Forty percent of China’s proposed retaliatory list targets chemicals – this is SOCMA’s foremost concern. American chemical manufacturers are the top exporting industry in the U.S., accounting for $181 billion in 2017, or 14 percent of all U.S. exports. Also, 30 percent of the more than 800,000 jobs in the U.S. chemical industry are export-dependent. 

While specialty chemicals are a sector of this vital industry, our members make products that improve downstream manufacturing. In fact, more than 96 percent of manufactured goods are touched in one way or another by chemistry. Given the chemical industry’s heterogeneity, we urge the Administration to consider the compound effects to the specialty chemical industry and its many downstream manufacturing sectors.

These duties, if applied, would cause disproportionate economic harm to U.S. interests, including small and medium-sized specialty chemical manufacturers Thus, if the 301 list is implemented, before implementation, SOCMA today urged USTR to work with the U.S. International Trade Commission (USITC) and U.S. Customs, to identify individual chemical products contained in many of the listed basket categories, and then reach out to consumers of such products to be sure there are reasonable alternatives to China. It is a very difficult task, especially for many of the smaller companies SOCMA represents, to cross-reference Harmonized Tariff Schedule (HTS) numbers on the 301 list with chemicals that companies are purchasing.

The specialty chemical industry saw terrific growth in 2017 and projects further growth in 2018. Threats of tariffs and retaliation have already adversely affected domestic industries. Markets, and particularly international markets, disfavor uncertainty. Tariffs inject uncertainty and will continue to shift sourcing away from the U.S. 

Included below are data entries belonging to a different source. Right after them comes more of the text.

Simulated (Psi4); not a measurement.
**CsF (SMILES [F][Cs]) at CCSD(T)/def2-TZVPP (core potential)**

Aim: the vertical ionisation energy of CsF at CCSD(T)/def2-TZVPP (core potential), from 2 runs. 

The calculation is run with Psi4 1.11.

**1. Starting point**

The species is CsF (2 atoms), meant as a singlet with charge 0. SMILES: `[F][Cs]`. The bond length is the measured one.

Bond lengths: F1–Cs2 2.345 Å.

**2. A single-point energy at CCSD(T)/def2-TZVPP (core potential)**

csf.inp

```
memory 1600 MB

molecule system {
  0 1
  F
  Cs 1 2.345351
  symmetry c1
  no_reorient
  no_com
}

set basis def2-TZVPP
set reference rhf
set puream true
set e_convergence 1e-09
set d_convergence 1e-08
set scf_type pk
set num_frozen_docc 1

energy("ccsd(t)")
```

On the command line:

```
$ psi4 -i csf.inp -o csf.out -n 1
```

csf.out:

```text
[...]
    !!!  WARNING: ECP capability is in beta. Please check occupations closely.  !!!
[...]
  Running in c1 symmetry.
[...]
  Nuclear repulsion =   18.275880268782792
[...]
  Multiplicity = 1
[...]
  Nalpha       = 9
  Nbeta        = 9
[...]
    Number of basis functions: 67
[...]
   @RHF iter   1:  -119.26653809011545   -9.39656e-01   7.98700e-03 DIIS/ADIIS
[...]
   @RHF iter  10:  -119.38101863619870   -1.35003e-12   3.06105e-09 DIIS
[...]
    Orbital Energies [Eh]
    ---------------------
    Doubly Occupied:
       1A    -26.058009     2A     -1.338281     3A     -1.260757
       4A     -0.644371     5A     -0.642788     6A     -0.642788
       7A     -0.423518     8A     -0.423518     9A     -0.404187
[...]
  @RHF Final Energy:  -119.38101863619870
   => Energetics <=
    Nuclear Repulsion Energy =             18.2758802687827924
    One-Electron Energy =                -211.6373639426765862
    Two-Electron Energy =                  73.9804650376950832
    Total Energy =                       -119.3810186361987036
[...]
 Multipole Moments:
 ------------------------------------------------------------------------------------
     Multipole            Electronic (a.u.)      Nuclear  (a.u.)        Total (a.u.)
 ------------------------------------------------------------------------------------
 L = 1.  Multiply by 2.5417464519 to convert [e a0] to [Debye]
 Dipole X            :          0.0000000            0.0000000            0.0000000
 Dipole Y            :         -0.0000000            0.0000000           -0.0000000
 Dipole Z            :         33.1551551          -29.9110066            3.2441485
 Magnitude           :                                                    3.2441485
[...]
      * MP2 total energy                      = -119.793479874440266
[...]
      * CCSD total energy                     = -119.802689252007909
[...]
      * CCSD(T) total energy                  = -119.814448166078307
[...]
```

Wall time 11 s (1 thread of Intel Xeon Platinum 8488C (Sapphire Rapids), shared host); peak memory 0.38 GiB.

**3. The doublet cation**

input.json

The stakes are high as the Administration considers implementation. Today kicks off two days of high-level U.S.-China trade and investment talks at the Treasury Department. SOCMA is happy to see that the Administration has begun what SOCMA hopes are constructive and sustained negotiations to improve the manufacturing competitiveness of the chemicals trade – an industry that is particularly apt to grow economies and reestablish trust in our societies.